I enjoy reading movie reviews. The people who write them are called critics.
When they criticize a movie, or streaming show, that I was considering watching, often I'll decide to see something else instead. So critics can be wonderful.
However, there's also a critic who is uncomfortably close to me. In fact, it is me.
Or at least, a part of me who isn't shy about pointing out my screw-ups, mistakes, and such -- often in a caustic manner that leaves me feeling bad about myself.
I don't mind getting feedback about things I could have done better, whether from myself or anybody else.
But that inner critic often goes overboard, constantly reminding me of mistakes from long ago that I'm already well aware of and which can't be undone because they're in the distant past.
So I perked up when I came to a section in Robert Wright's book, "Why Buddhism is True," that talks about how Wright was able to deal with his own inner critic through mindfulness meditation.
Here's what Wright said about this.
I've always been good at convincing myself I've made a mistake, at chastising myself for it, and sometimes at pretty literally hating myself for it. For decades people have told me I shouldn't be like this.
They've said things like, "Don't beat yourself up about it."
This has always annoyed me. My feeling has been that you should beat yourself up about things you do wrong. Otherwise you may keep doing them!
And let's be honest, isn't one of the big problems with the world how many people do bad things and then don't feel any need for self-chastisement?
...The experience I had that night wasn't a full-fledged hallucination. As I entered that weird visual space, I didn't lose contact with the real world. I was aware that I was sitting in a meditation hall and that intense concentration had put my mind in a place it had never been.
But where was this place? Only after looking around a bit did I realize that the place my mind had entered was my mind -- or, at least, my mind's representation of my mind.
The tipoff was that I "saw" -- and, I guess, "heard" -- a particular thought I've had many times after doing something arguably stupid or inept or wrong.
The thought was "You screwed up."
Actually, "screwed up" is a sanitized version of the phrase I tend to use and of the phrase that constituted the thought I observed that night. Anyway, the main thing is this: I now saw this thought assume a form I had never seen it assume before.
Come to think of it, I had never seen this thought assume any form at all. But it now looked as if -- literally looked as if -- one part of my mind was speaking the thought to another part.
There was even a kind of line tracing the path of the message, like an arrow on a diagram indicating the direction of communication.

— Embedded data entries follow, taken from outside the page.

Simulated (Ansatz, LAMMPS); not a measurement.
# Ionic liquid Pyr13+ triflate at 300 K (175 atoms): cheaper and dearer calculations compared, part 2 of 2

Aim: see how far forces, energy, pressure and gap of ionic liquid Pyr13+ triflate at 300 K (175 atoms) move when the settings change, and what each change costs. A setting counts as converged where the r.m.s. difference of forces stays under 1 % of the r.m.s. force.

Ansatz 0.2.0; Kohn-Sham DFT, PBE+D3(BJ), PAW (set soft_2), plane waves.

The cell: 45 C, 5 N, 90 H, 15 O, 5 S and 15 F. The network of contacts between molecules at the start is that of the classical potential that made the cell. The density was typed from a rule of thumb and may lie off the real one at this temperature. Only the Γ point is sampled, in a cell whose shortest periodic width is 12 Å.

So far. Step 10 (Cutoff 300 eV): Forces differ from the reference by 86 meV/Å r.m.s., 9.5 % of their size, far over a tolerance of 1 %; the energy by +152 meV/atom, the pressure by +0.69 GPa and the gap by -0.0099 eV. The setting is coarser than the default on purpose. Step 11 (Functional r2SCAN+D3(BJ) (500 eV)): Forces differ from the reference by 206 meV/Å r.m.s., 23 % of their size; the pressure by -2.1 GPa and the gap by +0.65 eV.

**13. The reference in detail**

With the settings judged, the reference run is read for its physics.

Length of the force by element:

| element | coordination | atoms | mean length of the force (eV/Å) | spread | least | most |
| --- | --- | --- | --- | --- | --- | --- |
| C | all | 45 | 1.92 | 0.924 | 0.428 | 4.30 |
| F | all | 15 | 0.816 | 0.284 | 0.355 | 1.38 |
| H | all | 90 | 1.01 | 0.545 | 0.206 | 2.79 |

I watched this intracranial conversation, watched the message travel from sender to recipient, as a kind of outside observer, even though I thought of the recipient as in some sense being me.
It's almost impossible to convey in words the power of this experience and its aura of significance.
...And what was the truth I was seeing? What struck me at the time was that, for the first time ever, this standard thought of mine -- "You screwed up" -- didn't seem to be coming from me.
It was just some guy in my head doing the talking. And it wasn't clear that he was worth paying attention to. Who the hell was he, anyway?
Now, more than a decade later, having thought about this stuff more and written this book, I might answer, "He was a module in my mind."
But at the time I was thinking less academically, and the lesson seemed to be that in the future I could treat my inner critic with some critical distance, if not outright disdain.
As much as I had resisted efforts to quit beating myself up, as much as I had minimized the toll it took on me, the prospect of living without this self-torture now seemed powerfully appealing. I'm not much of a crier, but I started crying. I tried to do it quietly, but I did it fully.
...And then I lived happily ever after.
Actually, no. Another line in that Foreigner song, right after "feels like the very first time" is "like it never will again." And, indeed, I haven't had a meditative experience that joltingly powerful since then.
My belief that I would be able to access this plane again and again and use it to orchestrate my own personal spiritual renaissance was naive.
So was my belief that I would quit beating up on myself, though the frequency and severity of the beatings seems to have fallen off a bit.
OK, Wright's meditation experience wasn't truly mind changing. Still, it benefitted him. Here's another excerpt from his book that's an overview of his attitude toward meditation.
In case all this sounds too abstractly philosophical, let me try to put it in more practical form, as the answer to this oft-asked question: Will meditation make me happier? And, if so, how much happier?
Well, in my case -- as you will recall, I'm a particularly hard case -- the answer is yes, it's made me a little happier. That's good, because I'm in favor of happiness, especially my own.
At the same time, the argument I'd make to people about why they should meditate is less about the quantity of happiness than about the quality of the happiness.
The happiness I now have involves, on balance, a truer view of the world that the happiness I had before.
And a boost in happiness that rests on truth, I would argue, is better than a boost in happiness that doesn't -- not just because things that rest on truth have a more secure footing than things that don't, but because, as it happens, acting in accordance with this truth means behaving better toward your fellow beings.
So that's why I'd say that increments of happiness that insight meditation may add to your life are especially worth working for: because these are increments of valid happiness.
This is a happiness that is based on a multifaceted clarity -- on a truer view of the world, a truer view of other people, a truer view of yourself, and, I believe, a closer approximation to moral truth.